Not a good start to the day. Wakened at about 5.30 am by restless dog was unable to go back to sleep. Didn't have a book to hand, and it was much too early to call anyone, so sat here, in the chair, and listened to the wireless. My usual night-time listening is Talk Sport Radio, I love the fact that there are lunatics awake and frothing at the mouth in the early hours, but as it approaches 6 am, it's time for the talk to stop, and the sport to begin. During the week, the sport is inevitably something rough and sweaty, ie. football, but at the weekends it's more relaxed, a little something called 'Fisherman's Blues' the theme tune of which is, for the cogniscenti, a gentle tune of the same name by the Hothouse Flowers, but today I wasn't in the mood to imagine myself languishing beside a gentle English river, whilst fluffy white clouds scudded across a metallic blue sky, so I reached towards the remote control and ......aaarrghh!!! there it was, all eight legs of it, one waving languidly in the air, my bete noir, the horny autumnal male house spider.
Seeing a spider at 6am is bad enough, seeing a spider when you can only move and walk very slowly is pas un joke, not funny, no no not at all. So I did the only thing possible, I intercommed Katy. Now Katy, as her regular readers will know, went on the Friendly Spider course last year,
so although she is generally very displeased to be called that early, she immediately cheered up, and rushed downstairs ready to exhibit her spider catching skills. When she entered the sitting room, I was leaning in the chair as far as possible in the opposite direction to the spider with my eyes tightly shut and face screwed up like a three year old muttering 'No, no', under my breath.
My goodness, you should have seen Katy go, she whisked herself into the kitchen, and came back with a small pyrex bowl. Meanwhile, I struggled to my feet and shuffled off to the dining room. You know how they tell you that fear gives the crippled the ability to rise to their feet and run at times of deep fear and danger? Forget it. Didn't happen. Dragged myself with my customery gait of the wounded hyena into the dining room, and listened to Katy busying herself in the sitting room.
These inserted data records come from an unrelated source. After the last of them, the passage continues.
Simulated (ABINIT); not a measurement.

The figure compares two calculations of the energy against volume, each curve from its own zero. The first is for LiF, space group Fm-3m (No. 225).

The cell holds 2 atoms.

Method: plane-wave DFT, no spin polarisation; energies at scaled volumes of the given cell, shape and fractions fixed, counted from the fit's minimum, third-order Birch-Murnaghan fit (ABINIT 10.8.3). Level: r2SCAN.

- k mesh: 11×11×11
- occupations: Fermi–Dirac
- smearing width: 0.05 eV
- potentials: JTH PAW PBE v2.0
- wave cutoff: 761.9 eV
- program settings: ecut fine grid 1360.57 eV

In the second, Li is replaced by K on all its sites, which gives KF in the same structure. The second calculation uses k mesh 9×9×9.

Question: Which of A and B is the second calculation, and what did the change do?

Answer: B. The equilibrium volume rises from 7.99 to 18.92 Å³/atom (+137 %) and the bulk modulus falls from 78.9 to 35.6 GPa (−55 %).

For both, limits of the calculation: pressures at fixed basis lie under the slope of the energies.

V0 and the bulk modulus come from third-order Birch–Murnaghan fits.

Of course the damn not so itsy-bitsy thing had vanished. Katy was tremendously brave, or perhaps not as the Friendly Spider course had supposedly rid her of fear, and she certainly didn't sound frightened. Then she brought my handbag (which she had searched!) and other impedimenta into the dining room, and told me that she couldn't find it. Then she went back and searched some more. There it was, nestling under a nectarine, which let me tell you was delicious (the nectarine, not the spider), but it's not easy to put a pyrex bowl over a nectarine and trap a spider, so off it went, like a greyhound out of its' trap, scuttling into the relative safety of underneath the radiator. And it hasn't been seen since.
I spent the next 3 hours in the dining room, defying doctors' orders to keep my legs elevated, until I could legitimately call her again. So I thought that I'd catch up on my much neglected blogging, only to find that I'd been away so long that blogger wouldn't let me post on my old site. So, here I am, old title, new url, and I will try to find something interesting to say more often.